If you’re close to retirement age, the state of the economy is likely raising many questions. The current slump in the stock market means retirement plans like 401(k)s have taken a hit.

NY1 spoke with Nicholas Economides, professor of economics at the NYU Stern School of Business, about the state of the market and what people eyeing retirement should know right now.

This interview has been edited and condensed for clarity.

What does the stock market have to do with my retirement account?

Nicholas Economides: A lot of people have retirement accounts, which are invested in stocks, and they go up and down in value, depending on how the stock market goes. Right now, they're down about 20 to 25%. 

I wanted to retire this year. Any tips on what I should do?

It's better to try to keep this money in the stock market as long as possible because there is a chance that the stock market will recover and then you won't face the full loss of 20 or 25%. At the same time, if you have retired, you need to take some money out so what I'm saying is take money — take as much as you need — but don't take the whole amount. Just keep as much as possible in the retirement account and hopefully the stock market will recover.

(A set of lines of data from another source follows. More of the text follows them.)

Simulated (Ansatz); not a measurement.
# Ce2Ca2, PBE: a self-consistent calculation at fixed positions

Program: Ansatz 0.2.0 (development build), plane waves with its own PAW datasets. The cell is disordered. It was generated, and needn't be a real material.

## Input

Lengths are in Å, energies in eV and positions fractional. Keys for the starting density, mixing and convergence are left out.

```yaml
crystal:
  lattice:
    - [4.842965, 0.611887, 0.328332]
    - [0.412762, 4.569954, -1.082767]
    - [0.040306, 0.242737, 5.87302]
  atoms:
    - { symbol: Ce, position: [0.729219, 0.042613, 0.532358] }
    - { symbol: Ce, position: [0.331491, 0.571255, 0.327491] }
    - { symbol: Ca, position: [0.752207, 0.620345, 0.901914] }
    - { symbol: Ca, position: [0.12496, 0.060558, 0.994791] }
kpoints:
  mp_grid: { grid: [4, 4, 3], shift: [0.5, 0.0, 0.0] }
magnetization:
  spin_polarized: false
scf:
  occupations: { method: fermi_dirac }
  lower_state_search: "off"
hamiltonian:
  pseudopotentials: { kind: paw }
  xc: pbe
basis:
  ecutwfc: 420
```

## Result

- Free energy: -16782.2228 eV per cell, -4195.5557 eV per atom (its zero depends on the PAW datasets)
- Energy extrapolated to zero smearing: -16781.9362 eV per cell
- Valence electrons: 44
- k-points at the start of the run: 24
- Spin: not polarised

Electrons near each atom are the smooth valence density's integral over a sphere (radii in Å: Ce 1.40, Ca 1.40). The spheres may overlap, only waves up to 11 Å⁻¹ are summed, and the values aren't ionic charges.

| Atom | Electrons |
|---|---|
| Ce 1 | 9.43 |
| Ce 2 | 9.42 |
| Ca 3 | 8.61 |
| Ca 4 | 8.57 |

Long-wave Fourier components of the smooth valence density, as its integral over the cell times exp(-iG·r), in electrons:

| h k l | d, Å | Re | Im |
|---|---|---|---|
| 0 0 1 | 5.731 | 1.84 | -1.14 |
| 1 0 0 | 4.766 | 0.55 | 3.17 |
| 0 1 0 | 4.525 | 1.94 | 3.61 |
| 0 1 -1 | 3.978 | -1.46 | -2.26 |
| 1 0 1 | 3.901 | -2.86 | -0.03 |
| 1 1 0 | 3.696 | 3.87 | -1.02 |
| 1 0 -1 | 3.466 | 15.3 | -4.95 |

What about inflation? How will that impact retirees?

Inflation has cut the purchasing power of everybody, especially retirees. So because of that, some people might consider, if they can, postponing retirement, and retiring in a couple of years rather than today. And that way, they will have more income, and more flexibility, and they will not be on a fixed income. And they might be able to avoid to some extent, the impact of inflation. 

What caused all this?

In 2021, the federal government gave out more than $2 trillion to people and, at the same time, the production of the United States had not increased so people found themselves with a lot of money in their pockets and [this] drove up prices. That's how inflation started in the United States. But then, at the end of February of this year, Russia invaded Ukraine. This created extra disruptions, especially in energy — gasoline, natural gas, diesel and so on. Those prices skyrocketed. Because these are fundamental goods of energy, because they're so crucial for the U.S. economy — that drove up further inflation. It wasn't the original cause, but it was a significant contributing cause to high inflation. That's where we find ourselves today. 

Is there a timeframe we can expect this all to get better?

I wouldn't really expect any significant changes in inflation for the next couple of years. We might be facing five years of inflation going forward and that means that people have to take into account that every year going forward, their purchasing power is going to be lower. It has a cumulative effect.

The stock market might improve [sooner], especially if the war [in Ukraine] ends because that contributes to instability in the world financial markets. If the war ends, it's possible that the stock market will improve in a year, faster, let's say, than inflation.